Left image: Statue of Jacob Leisler by Solon H. Borglum
on North Avenue in New Rochelle, NY (1913).



Support for the Jacob Leisler Project


The Friends of Jacob Leisler supports the efforts of the Jacob Leisler Papers Project to collect, conserve, and make accessible these important documents and exhibits relating to a pivotal period in the development of New York and modern America.

The Jacob Leisler Paper Project needs your support to cover the expenses of ongoing research, as well as to finance the purchase of additional documents and to create conferences and exhibits.

                            Become a member of the Friends of Jacob Leisler



The Staff


David William Voorhees, Director of the Jacob Leisler Papers Project, is also Managing Editor of de Halve Maen, a quarterly scholarly journal devoted to New Netherland studies published by The Holland Society of New York. Formerly the Managing Reference History Editor at Charles Scribner's Sons and a Co-Editor of The Papers of William Livingston, he received a Ph.D. in history from New York University in 1988. His published works include The Concise Dictionary of American History (1983), The Holland Society: A Centennial History 1885-1985 (1985), and Records of the Reformed Protestant Church of Flatbush, Kings County, New York, Volume 1, 1677-1720 (1999), Volume 2, Deacons' Accounts, 1654-1709 (2009), as well as numerous works on late-seventeenth-century New York.

Firth Haring Fabend, member of the Advisory Board of the Jacob Leisler Papers Project, received a Ph.D. in American Studies from New York University. She is the author of A Dutch Family in the Middle Colonies, 1660-1800, and Zion on the Hudson: Dutch New York and New Jersey in the Age of Revivals, both published by Rutgers University Press, and numerous essays on the Dutch in America. An independent historian, Dr. Fabend is a Fellow of both The Holland Society of New York and the New Netherland Institute.

Jaap Jacobs, member of the Advisory Board of the Jacob Leisler Papers Project, specializes in the colonial history of the Dutch Republic in the seventeenth and eighteenth century, in particular the Dutch in the Atlantic World. He obtained his Ph.D. from Leiden University in 1999 and in 2005 published New Netherland. A Dutch Colony in Seventeenth-Century America. He has published various articles on New Netherland and is currently working on a biography of Petrus Stuyvesant.

Wim Klooster, is an Associate Professor of History at Clark University. His publications include The Dutch in the Americas, 1600-1800 (1997), Illicit Riches: Dutch Trade in the Caribbean, 1648-1795 (1998), The Atlantic World: Essays on Slavery, Migration, and Imagination (2005, coedited with Alfred Padula), and Power and the City in the Netherland World, coedited with Wayne te Brake (2006).
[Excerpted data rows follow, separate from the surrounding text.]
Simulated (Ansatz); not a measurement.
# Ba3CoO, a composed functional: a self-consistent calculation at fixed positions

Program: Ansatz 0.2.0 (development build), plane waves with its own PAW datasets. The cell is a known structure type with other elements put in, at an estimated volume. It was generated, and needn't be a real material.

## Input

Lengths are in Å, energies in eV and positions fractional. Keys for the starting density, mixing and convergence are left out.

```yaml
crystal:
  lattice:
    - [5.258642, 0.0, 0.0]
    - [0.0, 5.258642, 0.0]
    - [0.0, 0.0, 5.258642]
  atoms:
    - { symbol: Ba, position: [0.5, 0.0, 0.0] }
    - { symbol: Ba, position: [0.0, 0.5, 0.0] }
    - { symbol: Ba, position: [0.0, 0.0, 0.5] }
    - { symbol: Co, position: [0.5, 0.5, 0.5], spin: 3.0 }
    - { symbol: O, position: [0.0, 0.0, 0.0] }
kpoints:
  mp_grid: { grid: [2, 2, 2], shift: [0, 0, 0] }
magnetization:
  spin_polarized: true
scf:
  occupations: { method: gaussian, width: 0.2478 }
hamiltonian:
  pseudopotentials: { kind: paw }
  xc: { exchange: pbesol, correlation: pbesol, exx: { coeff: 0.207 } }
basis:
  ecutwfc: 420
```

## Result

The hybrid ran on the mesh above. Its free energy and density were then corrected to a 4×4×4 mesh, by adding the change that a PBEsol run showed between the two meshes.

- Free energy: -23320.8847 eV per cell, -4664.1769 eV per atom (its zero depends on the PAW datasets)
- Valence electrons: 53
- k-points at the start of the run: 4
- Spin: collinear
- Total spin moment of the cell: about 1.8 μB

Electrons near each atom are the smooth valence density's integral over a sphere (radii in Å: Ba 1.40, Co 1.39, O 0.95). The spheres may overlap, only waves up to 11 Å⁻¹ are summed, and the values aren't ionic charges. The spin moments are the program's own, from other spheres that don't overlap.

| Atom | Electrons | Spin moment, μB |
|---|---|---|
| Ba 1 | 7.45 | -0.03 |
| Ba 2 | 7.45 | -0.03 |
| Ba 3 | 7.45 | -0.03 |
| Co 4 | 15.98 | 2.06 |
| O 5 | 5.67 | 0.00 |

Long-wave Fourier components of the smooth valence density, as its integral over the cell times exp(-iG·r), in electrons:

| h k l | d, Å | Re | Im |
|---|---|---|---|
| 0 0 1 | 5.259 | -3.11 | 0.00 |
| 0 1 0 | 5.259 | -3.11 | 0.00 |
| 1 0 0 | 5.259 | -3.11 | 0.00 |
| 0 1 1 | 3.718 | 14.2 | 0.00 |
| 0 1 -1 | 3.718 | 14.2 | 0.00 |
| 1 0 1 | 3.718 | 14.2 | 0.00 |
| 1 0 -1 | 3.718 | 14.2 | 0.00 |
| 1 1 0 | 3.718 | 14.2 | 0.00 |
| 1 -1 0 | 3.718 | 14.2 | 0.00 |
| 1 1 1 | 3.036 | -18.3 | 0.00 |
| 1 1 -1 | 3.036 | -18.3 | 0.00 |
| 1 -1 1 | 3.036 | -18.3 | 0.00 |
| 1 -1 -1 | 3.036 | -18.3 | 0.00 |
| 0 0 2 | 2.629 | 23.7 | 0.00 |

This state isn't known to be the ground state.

Antonia Kolb, D.I.A., member of the Advisory Board of the Jacob Leisler Papers Project, is a direct descendant of Jacob Leisler's brother, Johann Adam. She studied Architecture at the Technische Universität, München and is a self-employed engineer for projects in Germany and other European countries. She is an active member of several history societies and currently working on different private history projects.

Karen O. Kuppeman, member of the Advisory Board of the Jacob Leisler Papers Project, is Silver Family Professor of History at New York University. Her book Indians and English: Facing Off in Early America (Ithaca, 2000) won the American Historical Association's Prize in Atlantic History. Her other book length publications include Roanoke: The Abandoned Colony, 2nd Edition (2007) and The Jamestown Project (2007).